For many managers, career development is about putting the hours in, developing performance and skills and then moving up the ladder when the opportunity comes along.
The next rung to climb may, depending on the organization (and how organized they are) be structured to bring the best out of the potential that manager seems to have, dictated by the outcomes of assessments, performance reviews and consequently ‘noticed’ possibilities espied by line managers, project team leaders and others – often in random ways.
The next opportunity comes along on a wing and a prayer and suddenly you’re in the thick of a new challenge, trying to make the best of what you inherit. That can be an established team running well; a poor team who are struggling (‘Where did our last boss go, anyway?’) or a new project where the sheet of paper is blank.
The temptation to get in the thick of what you find is very attractive.
Heads down and see how things show up is an easy attitude to have. Being really busy from the off, shows the team your style of hard work, focus on the short terms and, above all, role-model the level of effort you expect from them real soon.
Smart managers are a lot cleverer than this. They DO invest their early days creating excellent relationships with their people. They show interest in them, listen a lot to show that they care and show they want to learn and understand about them.
And from a very early stage, they use the language of ‘goals’ and ‘expectations’ so that this becomes embodied in the culture of how the team will operate.

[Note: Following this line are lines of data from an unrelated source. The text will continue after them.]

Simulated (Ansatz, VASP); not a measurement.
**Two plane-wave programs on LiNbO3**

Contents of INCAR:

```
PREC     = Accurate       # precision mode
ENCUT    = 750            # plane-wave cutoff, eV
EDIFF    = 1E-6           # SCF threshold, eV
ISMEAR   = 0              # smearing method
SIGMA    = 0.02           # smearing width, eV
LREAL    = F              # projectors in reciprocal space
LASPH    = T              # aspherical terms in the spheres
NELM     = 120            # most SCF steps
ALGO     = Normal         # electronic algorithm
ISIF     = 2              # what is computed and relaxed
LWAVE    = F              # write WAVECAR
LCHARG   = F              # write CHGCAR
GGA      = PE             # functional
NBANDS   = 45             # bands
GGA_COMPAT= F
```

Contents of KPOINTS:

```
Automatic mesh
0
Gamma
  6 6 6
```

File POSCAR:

Some caution in the goals created will be necessary, of course, to ensure the direction taken is fully aligned with the outputs expected too. That said, there’s nothing wrong with creating goals together from early on in the relationships – and then together tweaking them as necessary.
The alternative of blindly drifting along, is a recipe for only one outcome, a vague set of results achieved with people who are puzzled with what they are supposed to be doing and disillusioned all the more because of this.
Better to have clearly focused goals to start and then refine together, than have ill-defined (if any) goals and no real direction.